But there was a rabbi and a jewish scholar on the history channel the other day talking about Enoch and they referred to it as Apocryphal rabbinical tradition of what happened to him.
That's okay. It would have been more technically accurate to say "extracanonical" or "parabiblical" with reference to rabbinical traditions because they bear rabbinical halakhic authority and are not "spurious" like pseudonymous works, whereas when it comes to the Enochic literature, it is fair to call it "apocryphal" but a better term would have been pseudepigraphal, which is the specific term for the genre they belong to. But in a popular program on the History Channel, I don't think "pseudepigrapha" is as readily understood by the general audience as "apocrypha".
Apocalyptic doesn't mean just prophecies of doom, and groom but tends word tends to be used in connection with prophesies not past, or hidden doings of heavenly beings unless they are involved in the fullfillment prophecy of course.

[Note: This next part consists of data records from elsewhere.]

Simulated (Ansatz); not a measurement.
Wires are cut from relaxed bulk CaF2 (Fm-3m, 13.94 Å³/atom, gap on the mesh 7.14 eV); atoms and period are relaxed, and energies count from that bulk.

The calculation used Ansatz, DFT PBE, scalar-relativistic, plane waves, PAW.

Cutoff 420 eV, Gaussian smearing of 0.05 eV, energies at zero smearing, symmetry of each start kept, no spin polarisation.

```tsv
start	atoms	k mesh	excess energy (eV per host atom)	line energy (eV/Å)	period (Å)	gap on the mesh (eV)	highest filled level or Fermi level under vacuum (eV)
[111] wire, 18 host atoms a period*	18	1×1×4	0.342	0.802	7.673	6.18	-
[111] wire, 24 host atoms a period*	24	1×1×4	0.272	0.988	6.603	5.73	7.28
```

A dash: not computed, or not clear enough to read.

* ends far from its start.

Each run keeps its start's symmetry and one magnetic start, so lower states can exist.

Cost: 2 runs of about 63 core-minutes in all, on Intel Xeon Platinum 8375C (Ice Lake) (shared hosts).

Partially correct, but this is really overgeneralized. What does the Book of Luminaries, which circulated at Qumran as an independent book, have to do with the fulfillment of prophecy? There is also quite a LOT of the past in apocalypse, e.g. especially the apocalyptic survey of history. Within the Enochic genre, the Book of Watchers (detailing how the angels sinned and how giants came to be on the earth), the Animal Apocalypse (which relates the whole history of mankind from Adam to the Flood to the exodus to David to the Exile to the eschaton), the dream vision of the Flood in the Book of Dreams, and the "Birth of Noah" story appended to the Epistle of Enoch come to mind especially. All of this is relevant to the end times, but quite a lot of 1 Enoch is in fact devoted to "prologue".
Apocryphal tends to do with things not covered in the bible, and yes it has a negative meaning to it which it got over time do to the corniness of some of the stuff left out of the bible.
Extracanonical is probably a better term for what you mean. Not everything extracanonical is apocryphal. Josephus' Wars of the Jews is extracanonical, but it is hardly apocryphal.